The U.S. Supreme Court has ruled in Kisor v. Wilkie, a case not specifically about retirement plans or the Employee Retirement Income Security Act (ERISA), but which nonetheless could have resulted in the total upheaval of the retirement plan regulatory system established by the Department of Labor (DOL) under ERISA.
At the core of Kisor v. Wilkie is a Vietnam War veteran named James Kisor, who more than a decade ago appealed the denial of his disability benefits by the Department of Veterans Affairs. As case documents show, the underlying disagreement stems from differing definitions of the term “relevant” as used in regulations “which are created, interpreted, and enforced by the VA.”
According to Alex Hontos, a partner in Dorsey & Whitney’s Minneapolis office who specializes in government litigation and enforcement, the outcome of this seemingly unrelated case could have been monumental for the retirement planning industry, as it ultimately tested the principle that courts should defer to agency interpretations of ambiguous regulations under a precedent known as “Auer Deference.”
According to Hontos, the Auer Deference has survived, “but just barely.” He says the Supreme Court’s multiple published opinions in the case are muddled, implying that it will likely have to return to the issue as soon as next year, because lower courts are going to come to divergent approaches.

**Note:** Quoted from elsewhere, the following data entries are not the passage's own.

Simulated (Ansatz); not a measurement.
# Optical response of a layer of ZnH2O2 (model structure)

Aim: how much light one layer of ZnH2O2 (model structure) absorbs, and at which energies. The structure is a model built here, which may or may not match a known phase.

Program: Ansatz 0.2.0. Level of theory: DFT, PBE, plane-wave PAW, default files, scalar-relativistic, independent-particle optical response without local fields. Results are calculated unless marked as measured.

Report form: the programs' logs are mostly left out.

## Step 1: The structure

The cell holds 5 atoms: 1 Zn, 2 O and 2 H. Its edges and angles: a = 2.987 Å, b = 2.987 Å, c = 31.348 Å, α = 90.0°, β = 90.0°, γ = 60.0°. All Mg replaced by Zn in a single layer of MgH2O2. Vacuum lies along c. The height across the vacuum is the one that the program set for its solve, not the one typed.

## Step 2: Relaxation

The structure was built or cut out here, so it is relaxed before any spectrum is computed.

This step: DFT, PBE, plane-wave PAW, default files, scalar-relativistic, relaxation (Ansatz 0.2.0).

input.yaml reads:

“A fractured and divided court produces fractured and divided decisions—the Kisor case proves it,” Hontos says.
Indeed, a summary of the ruling published on SCOTUSblog demonstrates the complexity of the ruling issued: “Justice Kagan announced the judgment of the Supreme Court and delivered the opinion of the court with respect to Parts I, II–B, III–B, and IV, in which Chief Justice Roberts and Justices Ginsburg, Breyer, and Sotomayor joined, and an opinion with respect to Parts II–A and III–A, in which Justices Ginsburg, Breyer, and Sotomayor joined. Chief Justice Roberts filed an opinion concurring in part. Justice Gorsuch filed an opinion concurring in the judgment, in which Justice Thomas joined, in which Justice Kavanaugh joined as to Parts I, II, III, IV, and V, and in which Justice Alito joined as to Parts I, II, and III. Justice Kavanaugh filed an opinion concurring in the judgment, in which Justice Alito joined.”
According to Hontos, the practical upshot of all this complexity is that courts after Kisor are less likely to defer to agency interpretations of their own regulations, but they still have room to do so.
“Business and other conservative interests had aligned against Auer Deference,” he notes. “They will be somewhat disappointed that the Supreme Court failed to overrule Auer outright. The fact that Justice Kagan’s opinion cabins Auer, however, will be a positive for those seeking to reframe the way courts defer to agency interpretations.”
Hontos adds that the liberal justices were able to preserve Auer Deference from an attack by the conservative bloc lead by Gorsuch.
“The liberal justices were also able to reaffirm the importance of stare decisis—the legal principle of determining points in litigation according to precedent—something that has been under threat by the conservative bloc,” Hontos adds.
Reflecting on the implications of the ruling, Kevin Walsh, a principal with Groom Law, says that while the decision could have had a far greater impact, it will still “directly influence the way courts defer to federal agencies such as the DOL when they issue sub-regulatory guidance or they take positions in legal briefs that they say are providing their viewpoint on ambiguous statues or regulations.”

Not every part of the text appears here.